A prominent figure in British royal history who stood witness to some of the 20th century’s most pivotal moments in the monarchy has died. Lady Pamela Hicks, daughter of Lord Louis Mountbatten of Burma and a lifelong fixture of the British royal circle, passed away on June 5, 2026, at 97.
Her daughter, India Hicks, announced the death on Instagram, calling her mother “truly the last of her kind.”
Lady Pamela’s connection to the crown ran deep through blood and service. As the daughter of Lord Louis Mountbatten of Burma and the first cousin of Prince Philip, Duke of Edinburgh, she became Queen Victoria’s oldest surviving descendant after Philip’s death in 2021. She was Victoria’s great-great-granddaughter.

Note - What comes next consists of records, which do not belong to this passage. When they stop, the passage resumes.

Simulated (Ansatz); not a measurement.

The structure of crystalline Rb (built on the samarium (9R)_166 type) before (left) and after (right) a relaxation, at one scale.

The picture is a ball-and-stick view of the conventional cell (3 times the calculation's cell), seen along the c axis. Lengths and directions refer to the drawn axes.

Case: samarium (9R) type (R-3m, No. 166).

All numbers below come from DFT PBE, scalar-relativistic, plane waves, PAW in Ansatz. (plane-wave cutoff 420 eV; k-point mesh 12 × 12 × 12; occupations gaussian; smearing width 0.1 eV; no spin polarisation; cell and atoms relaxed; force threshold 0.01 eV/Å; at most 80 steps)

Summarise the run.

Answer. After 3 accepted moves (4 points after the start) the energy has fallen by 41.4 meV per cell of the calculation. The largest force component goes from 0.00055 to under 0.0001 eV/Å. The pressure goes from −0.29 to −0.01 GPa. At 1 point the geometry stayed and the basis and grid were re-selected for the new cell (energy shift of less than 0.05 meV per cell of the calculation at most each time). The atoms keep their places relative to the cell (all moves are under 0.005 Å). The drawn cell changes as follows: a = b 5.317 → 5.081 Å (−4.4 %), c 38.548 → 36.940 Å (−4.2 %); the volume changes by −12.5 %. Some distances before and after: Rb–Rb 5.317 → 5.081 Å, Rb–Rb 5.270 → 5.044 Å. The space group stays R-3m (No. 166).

Present at a Historic Turning Point
In February 1952, Lady Pamela accompanied Princess Elizabeth and Prince Philip on their tour of Kenya. At the Treetops Hotel, she witnessed the moment when word arrived that King George VI had died in his sleep back in England. Recounting the scene years later on her daughter’s podcast, she described how the princess climbed the observation ladder a princess and descended a queen. She remembered approaching Elizabeth and embracing her, then dropping into a deep curtsy moments later upon realizing she now stood before a sovereign.
Five years earlier, in 1947, she had been one of eight bridesmaids at Princess Elizabeth’s wedding, a ceremony she recalled as a “tremendous rush” because she had only just returned from India. “All the other bridesmaids had endless rehearsals,” she later said. “But I was thrown in the deep end, because by the time we arrived in London, there was less than a week to go. I only had time for two dress fittings.”
Her long relationship with Queen Elizabeth II, whom she served as bridesmaid and lady-in-waiting, continued until the queen’s death. Lady Pamela attended the funeral at Westminster Abbey in 2022, mourning the friend she had served for decades.
An Isolated Upbringing Despite Royal Connections
Lady Pamela entered the world on April 19, 1929, in the Ritz hotel in Barcelona, Spain, arriving five weeks prematurely with a royal guard posted outside the building. Her mother, Edwina Ashley, reportedly told her father, “I am so sorry it isn’t a boy.” Her godparents included King Alfonso XIII of Spain and the Duke of Kent.
Despite such privilege, her childhood was marked by loneliness. Raised by nannies and governesses while her father pursued naval duties and her mother traveled at length with companions, she and her elder sister, Patricia, were once left at the age of eight for four months in a Budapest hotel after their mother lost the slip of paper bearing the address.
“I never liked my mother,” she told an interviewer in 2012. “She had no idea how to play with children. She was a woman who could never have a close conversation with you and who needed constant flattery; if she didn’t have that she became lonely and miserable.” Her father, by contrast, she revered.
When war broke out in 1939, Pamela and Patricia were evacuated to New York, where they lived with the heiress Cornelia Vanderbilt. Pamela returned home within a year, undone by homesickness. In 1946, when Mountbatten was appointed the last viceroy of India, she joined her parents in Delhi, where the viceregal lodge contained 340 rooms, a mile and a half of corridors, grounds of 190 acres and 25 servants whose sole task was cutting flowers.
Personal Life and Final Years
In 1960, Lady Pamela married the celebrated interior designer David Hicks, whose flamboyant style and influence helped define mid-century British design. He died in 1998. The couple had three children — Edwina Brudenell, Ashley Hicks and India Hicks — all of whom survive her.
She did not attend the coronation of King Charles III the following year, the result of a sharply reduced guest list compared with the 1953 ceremony she had witnessed as a young woman. India wrote that her mother was not offended at all.
A spokesperson for King Charles said on June 5 that the monarch was greatly saddened to learn of her death, expressing fondest memories and deepest gratitude for her long life and loyal service to Queen Elizabeth, according to a statement reported by the BBC.
Episodes from her remarkable life were dramatized in Netflix’s “The Crown.” Writing in Town and Country in 2016, India Hicks reported that her mother had judged the series favorably.
In her Instagram tribute, India Hicks captured the contradictions of a life spent both at the center of history and in the shadow of larger figures — her parents, her sister, her husband, the queen she served. She wrote of her mother as making “incomparable company, carrying her memories lightly, and always with humour,” in a passage echoed in obituaries across Britain.
Lady Pamela’s death severs one of the last living threads connecting the modern Windsors to the imperial age into which she was born — a world of viceroys and empresses, of Buckingham Palace bridal parties and African game lodges where the order of succession turned overnight.